As an engineering student, I'm forced to use Windows for certain software, including SolidWorks, MATLAB, and Ansys Mechanical. Unfortunately, Windows is a truly terrible operating system that works against the user in every way possible. Here is a collection of things that I do to make it a little bit more usable.
Windows 10 is still well supported as of writing, and Windows 11 offers me no benefits besides an even less coherent UI and new dialogs to learn.
Paying $100+ for Windows and Office is unreasonable, so I use these scripts to activate it for free.
Unfortunately some apps I need are only downloadable via the Microsoft Store, which is not included in Windows 10 LTSC, so to add it back, you can follow the instructions published in this MakeUsOf article.
Even Windows LTSC still ships with user-monitoring and spyware built into the operating system, so I use O&O ShutUp10++ to remove most of it.

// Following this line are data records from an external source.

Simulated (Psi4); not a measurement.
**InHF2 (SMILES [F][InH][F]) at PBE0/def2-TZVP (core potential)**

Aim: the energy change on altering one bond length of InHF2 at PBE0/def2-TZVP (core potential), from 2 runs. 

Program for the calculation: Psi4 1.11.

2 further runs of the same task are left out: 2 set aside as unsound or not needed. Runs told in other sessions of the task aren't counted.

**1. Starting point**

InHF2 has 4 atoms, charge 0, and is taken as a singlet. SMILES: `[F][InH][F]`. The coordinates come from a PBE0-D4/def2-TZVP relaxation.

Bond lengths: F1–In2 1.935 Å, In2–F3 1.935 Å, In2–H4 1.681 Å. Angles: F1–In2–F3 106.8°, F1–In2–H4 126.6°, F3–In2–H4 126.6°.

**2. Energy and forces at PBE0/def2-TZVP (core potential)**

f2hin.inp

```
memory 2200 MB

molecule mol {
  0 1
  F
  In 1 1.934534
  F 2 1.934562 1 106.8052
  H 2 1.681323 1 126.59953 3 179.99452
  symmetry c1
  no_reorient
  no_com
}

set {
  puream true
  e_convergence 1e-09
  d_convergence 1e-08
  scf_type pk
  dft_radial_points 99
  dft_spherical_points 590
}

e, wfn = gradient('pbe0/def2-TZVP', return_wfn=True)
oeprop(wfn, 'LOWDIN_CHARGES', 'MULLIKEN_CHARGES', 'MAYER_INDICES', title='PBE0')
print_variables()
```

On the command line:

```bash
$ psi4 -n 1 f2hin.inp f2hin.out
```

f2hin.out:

Most unix systems have a setting called "focus follows mouse" where the window under the mouse is brought to focus so you can, for example, quickly alternate entering text between two windows just by hovering your mouse over the one you want to use. Windows has something similar to this feature, however it also raises the requested window to the top, which takes away much of the convinience of traditional focus follows mouse behaviour.
X-Mouse Control is an open-source application that you only need to run once to set Windows to behave with this traditional behaviour.
I use it to enable my Colemak-DH keymap, and to remap caps/control/escape.